Netbooks are great. No, really, they are. Cheap, highly portable, and practically disposable, these little computers have pushed many schools farther towards really favorable student-computer ratios than just about any device. And whether they're Dell's latest Latitude 2110, Intel's Classmate, or anything in between, we've seen that they can work very well for students and teachers.
That being said, there are plenty of times when they simply don't cut the mustard. I started typing this on something of an un-netbook, the Lenovo X100e. While it looks and feels like a netbook in many ways, the dual-core Neo processor and NVidia graphics make it pretty tolerable as a daily machine. It also can't be had for the rock bottom prices of the average netbook, but its full-sized keyboard and 11" screen make it worth the price (Amazon sells the model I've been using for around $500).
Notice, however, that I said I started typing this on the X100e (which, I should add, has been my primary computer for a couple of months now). Then my MacBook Pro arrived. I'm not typing on the X100e anymore.
This isn't to say that the Lenovo isn't a great ultraportable. It really is perfect for what it does. It travels well, it's durable, it has a great keyboard, and performance is tolerable for daily use. However, given the choice between tolerable and really fast, or between a usable screen and 15 inches of high-res anti-glare glory, I'm going to opt for the latter. I'm sure I'll regret that the next time I'm on my way to New York and I'm missing 3 pounds of Lenovo lightness easily cradled on my lap, but the performance tradeoffs are now such, given that I spend as much as 15 hours a day on my computer, that I can live with the feel of warm aluminum on my lap and the glares of other train riders between whom I'm squeezed.
That's me, though. I'm a professional writer and content creator. I can justify the cost of the MBP (and, to be honest, my wife would beg to differ with you). By leveraging the low cost of entry represented by netbooks, schools can get many more computers into many more hands, making 1:1 not only possible, but more realistic than it has ever been. Younger kids in particular can benefit from netbooks that are sized perfectly for smaller hands, smaller backbacks, and smaller spaces, not to mention low costs and increasingly ruggedized features that make the computers OK for even the most accident-prone of children.
What happens, though, when kids move out of that K-6 ideal age group for netbook deployments? While students through grade 8 can certainly benefit from a well-designed deployment of netbooks (especially with dual-core Atoms on the way and solid solutions from the likes of Dell and Lenovo), it isn't hard to make a case for a different approach as kids get older.

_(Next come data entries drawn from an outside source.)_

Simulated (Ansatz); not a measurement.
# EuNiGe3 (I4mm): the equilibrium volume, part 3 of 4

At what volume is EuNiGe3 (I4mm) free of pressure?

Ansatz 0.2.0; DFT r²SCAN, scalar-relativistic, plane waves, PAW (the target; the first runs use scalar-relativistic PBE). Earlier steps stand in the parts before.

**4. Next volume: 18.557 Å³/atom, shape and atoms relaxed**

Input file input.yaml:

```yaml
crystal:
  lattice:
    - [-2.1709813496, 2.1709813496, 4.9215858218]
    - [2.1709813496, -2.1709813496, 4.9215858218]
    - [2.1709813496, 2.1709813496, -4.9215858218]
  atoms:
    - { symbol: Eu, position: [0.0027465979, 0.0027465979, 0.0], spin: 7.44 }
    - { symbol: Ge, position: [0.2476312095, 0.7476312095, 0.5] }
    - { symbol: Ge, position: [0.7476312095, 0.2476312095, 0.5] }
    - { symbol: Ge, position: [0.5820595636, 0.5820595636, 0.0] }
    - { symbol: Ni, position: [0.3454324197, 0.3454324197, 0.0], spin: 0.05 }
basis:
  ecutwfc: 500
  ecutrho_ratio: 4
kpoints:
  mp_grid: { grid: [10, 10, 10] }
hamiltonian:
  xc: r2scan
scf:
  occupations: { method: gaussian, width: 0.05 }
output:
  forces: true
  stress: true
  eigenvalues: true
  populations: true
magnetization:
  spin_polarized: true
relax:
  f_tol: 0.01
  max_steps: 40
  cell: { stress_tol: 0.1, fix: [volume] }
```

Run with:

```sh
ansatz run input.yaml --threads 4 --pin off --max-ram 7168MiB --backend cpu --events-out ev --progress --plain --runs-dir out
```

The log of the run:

I'm not suggesting that 8th graders really need MacBook Pros. Or even MacBooks, for that matter. However, if budgets are sufficiently constrained to make netbooks the only viable option for your secondary school students, then it's time to think about how else you might spend the money earmarked for those 200 HP Mini 100s. As I type this on the perfectly-spaced keyboard of my new MacBook with a Windows VM running at the same time as a couple of web browsers and iMovie happily encoding video, all at speeds that the X100e couldn't match with just Windows and Office running natively, I can't help but think that the netbook, when shoehorned around requirements and needs in the name of cost may not be the best use of those scarce resources.
Chances are, the emerging class of ultraportables like the X100e will meet the needs of older students very well without adding too much cost to the bottom line. But what happens when even $250 per student for a basic netbook is a stretch? $250 a student for 200 students is $50,000. At a minimum, that represents 10 high-end interactive whiteboards with integrated projectors, sound, and a netbook of their own. $50,000, could therefore buy a smartboard for every classroom in which those students learn every day and most likely pay for the professional development to train teachers to use them well.
$50,000 could buy 4 computer labs that are centrally managed and energy efficient, using solutions from Wyse or NComputing.
$50,000 could buy new projectors, screens, and interactive response systems for every classroom, enabling ongoing formative assessment. There would be money left over for training so that all teachers would fully understand the power of regular, immediate feedback.
$50,000 would install computing centers in every room with 7-8 stations taking advantage of Windows Multipoint Server or Edubuntu.
$50,000 would install servers running student information systems, learning management systems, and library systems, with training and initial setup included from any number of companies that act as value-added resellers for open source school solutions.
I'm sure you get the point. One could argue that any of the items I noted above could have as great or greater an impact as a 1:1 solution that isn't appropriate for a given age group or simply isn't implemented well.
When money is tight, but a school is committed to transforming education with and through technology, 1:1 (whether with netbooks or otherwise) is hardly the only means available. For many schools and students, 1:1 is the way to go. However, there is no shame in setting aside an unsustainable or poorly implemented 1:1 initiative in favor of other disruptive technologies that contribute directly to student achievement.